---
ticker: URI
company: URI
filing_type: 10-K
year_current: 2026
year_prior: 2025
risks_added: 2
risks_removed: 2
risks_modified: 2
risks_unchanged: 36
source: SEC EDGAR
url: https://riskdiff.com/uri/2026-vs-2025/
markdown_url: https://riskdiff.com/uri/2026-vs-2025/index.md
generated: 2026-06-01
---

# URI: 10-K Risk Factor Changes 2026 vs 2025

> Source: U.S. Securities and Exchange Commission (EDGAR)  
> Generated: 2026-06-01  
> All data extracted directly from official filings. No hallucinated content.

## Summary

| Status | Count |
|--------|-------|
| New risks added | 2 |
| Risks removed | 2 |
| Risks modified | 2 |
| Unchanged | 36 |

---

## New in Current Filing: We may fail to respond adequately to changes in technology and customer demands, which could adversely affect our results of operation, financial condition and cash flows.

In recent years, our industry and end-markets have been characterized by rapid changes in technology and customer demands. Our ability to continually improve our current processes and customer-facing tools in response to changes in technology or in customer expectations is essential in maintaining our competitive position and maintaining current levels of customer satisfaction. Failure to correctly identify and predict customer needs and preferences, to deliver high quality, innovative and competitive products to the market, to adequately protect our intellectual property rights or to acquire rights to third-party technologies, to provide adequate data security and privacy protections, and to stimulate customer demand for, and convince customers to adopt, new products, digital solutions and support services, could adversely affect our consolidated results of operations, financial condition and cash flows. In addition, we may experience technical or other difficulties that could delay or prevent the development or implementation of new products, digital solutions and support services. We also may not achieve the benefits that we anticipate from new technologies we develop or implement. The effects of these risks may, individually or in the aggregate, materially adversely affect our results of operations, financial condition and cash flows.

---

## New in Current Filing: We use AI in our business and in our products, and challenges with properly managing its use could result in reputational harm, competitive harm, and legal liability, and adversely affect our business or results of operations.

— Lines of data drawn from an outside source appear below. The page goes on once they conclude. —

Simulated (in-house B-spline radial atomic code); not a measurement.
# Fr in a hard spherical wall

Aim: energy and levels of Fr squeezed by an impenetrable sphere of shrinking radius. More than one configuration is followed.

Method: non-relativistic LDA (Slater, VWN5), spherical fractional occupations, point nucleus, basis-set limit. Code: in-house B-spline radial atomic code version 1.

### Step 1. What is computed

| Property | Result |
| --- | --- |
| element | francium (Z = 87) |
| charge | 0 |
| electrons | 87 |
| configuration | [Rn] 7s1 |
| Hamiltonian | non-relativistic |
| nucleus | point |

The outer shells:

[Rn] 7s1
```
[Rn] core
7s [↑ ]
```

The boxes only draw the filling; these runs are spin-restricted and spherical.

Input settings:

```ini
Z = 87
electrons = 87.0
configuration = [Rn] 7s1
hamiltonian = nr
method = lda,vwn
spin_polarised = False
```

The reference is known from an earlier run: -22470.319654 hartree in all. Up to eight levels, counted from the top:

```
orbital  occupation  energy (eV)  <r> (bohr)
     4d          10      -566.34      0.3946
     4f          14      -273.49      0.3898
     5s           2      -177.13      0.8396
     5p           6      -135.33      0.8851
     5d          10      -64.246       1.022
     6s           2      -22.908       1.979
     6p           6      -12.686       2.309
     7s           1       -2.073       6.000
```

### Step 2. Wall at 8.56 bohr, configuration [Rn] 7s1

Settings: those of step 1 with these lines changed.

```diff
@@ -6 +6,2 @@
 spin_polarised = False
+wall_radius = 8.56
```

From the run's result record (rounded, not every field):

We incorporate AI solutions into our products, services and features, and we leverage AI in our product development and our operations. If we are unable to effectively integrate AI into our business processes or keep pace with rapidly evolving AI technological developments, we may face a competitive disadvantage. At the same time, the use or offering of AI technologies may result in new or expanded risks and liabilities, including enhanced government or regulatory scrutiny, litigation, privacy and compliance issues, ethical concerns, confidentiality, reputational harm, and security risks. It is difficult to predict all the risks related to the use of AI. Changes in laws, rules, directives, and regulations governing the use of AI may adversely affect our ability to develop and use AI or subject us to legal liability. The cost of complying with laws and regulations governing AI could be significant and would increase our operating expenses, which could adversely affect our business, financial condition, results of operations and cash flows. Further, market demand and acceptance of AI technologies are uncertain, and our efforts to further incorporate AI into our processes may not succeed.

---

## No Match in Current: To service our indebtedness, we require a significant amount of cash and our ability to generate cash depends on many factors beyond our control.

*This section from the 2025 filing does not have a high-confidence textual match in 2026. It may have been removed, merged, or substantially reworded.*

We depend on cash on hand and cash flows from operations to make scheduled debt payments. To a significant extent, our ability to do so is subject to general economic, financial, competitive, legislative, regulatory and other factors that are beyond our control. We may not be able to generate sufficient cash flow from operations to repay our indebtedness when it becomes due and to meet our other cash needs. If we are unable to service our indebtedness and fund our operations, we will have to adopt an alternative strategy that may include: •reducing or delaying capital expenditures; •limiting our growth; •seeking additional capital; 11 11 11 Table of Contents Table of Contents •selling assets; or •restructuring or refinancing our indebtedness. Even if we adopt an alternative strategy, the strategy may not be successful and we may continue to be unable to service our indebtedness and fund our operations.

---

## No Match in Current: We rely on available borrowings under the ABL facility and the accounts receivable securitization facility for cash to operate our business, which subjects us to market and counterparty risk, some of which is beyond our control.

*This section from the 2025 filing does not have a high-confidence textual match in 2026. It may have been removed, merged, or substantially reworded.*

In addition to cash we generate from our business, our principal existing sources of cash are borrowings available under the ABL facility and the accounts receivable securitization facility. If our access to such financing was unavailable or reduced, or if such financing were to become significantly more expensive for any reason, we may not be able to fund daily operations, which would cause material harm to our business or could affect our ability to operate our business as a going concern. In addition, if certain of our lenders experience difficulties that render them unable to fund future draws on the facilities, we may not be able to access all or a portion of these funds, which could have similar adverse consequences.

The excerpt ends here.